Be it noted, the Bench notes in para 15 that, “The FIR does not prima facie disclose an element of deception or dishonest inducement to make out a case of cheating. Apart from the omnibus allegation that the petitioners and their son have not returned the gold ornaments, the FIR as well as the other material on record does not prima facie reveal that the said ornaments were entrusted to the petitioners and that they had refused to return the same or had dishonestly mis-appropriated the same or converted the same to their own use. On the contrary, the allegations in the FIR are that on 13/11/2019 the respondent No.2 and her father had gone to Dubai to collect her belongings. Respondent No.2 has stated that her husband gave some of the belongings but did not return gold and diamond jewelry and other valuable items. In such circumstances, the FIR and the other material on record also do not disclose offence under Section 420 and 406 of the IPC.”

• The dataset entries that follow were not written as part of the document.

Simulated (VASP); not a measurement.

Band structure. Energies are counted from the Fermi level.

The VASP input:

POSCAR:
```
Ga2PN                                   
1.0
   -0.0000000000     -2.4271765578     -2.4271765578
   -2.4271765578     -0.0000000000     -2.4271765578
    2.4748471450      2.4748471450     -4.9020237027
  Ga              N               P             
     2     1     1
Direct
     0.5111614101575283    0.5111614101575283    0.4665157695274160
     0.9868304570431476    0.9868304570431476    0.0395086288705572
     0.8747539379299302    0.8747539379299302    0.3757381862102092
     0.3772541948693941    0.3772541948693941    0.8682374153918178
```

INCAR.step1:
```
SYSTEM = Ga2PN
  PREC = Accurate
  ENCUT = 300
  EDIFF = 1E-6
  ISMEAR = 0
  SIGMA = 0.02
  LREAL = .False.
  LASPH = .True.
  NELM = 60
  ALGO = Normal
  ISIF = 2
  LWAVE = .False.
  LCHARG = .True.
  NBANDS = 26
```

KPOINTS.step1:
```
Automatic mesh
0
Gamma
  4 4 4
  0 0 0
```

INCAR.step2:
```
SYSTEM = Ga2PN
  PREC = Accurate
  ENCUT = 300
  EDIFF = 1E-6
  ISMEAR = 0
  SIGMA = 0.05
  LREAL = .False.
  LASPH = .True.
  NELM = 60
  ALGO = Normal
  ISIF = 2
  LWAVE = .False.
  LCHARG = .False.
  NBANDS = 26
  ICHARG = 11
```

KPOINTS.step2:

Most forthrightly, the Division Bench points out in para 26 that, “There is absolutely no material on record to indicate that the bank accounts and FDs of the petitioners had any nexus with commission of any offence. The Investigating Officer as well as the learned APP has not been able to give any plausible or valid reason to freeze the bank accounts/F.Ds of the petitioners and further they have not been able to demonstrate that the seizure was reported to the Magistrate forthwith, as mandated under sub section (3) of Section 102 Cr.P.C. The action, which is totally high handed and arbitrary gives an impression of unfairness and/or ulterior motive.”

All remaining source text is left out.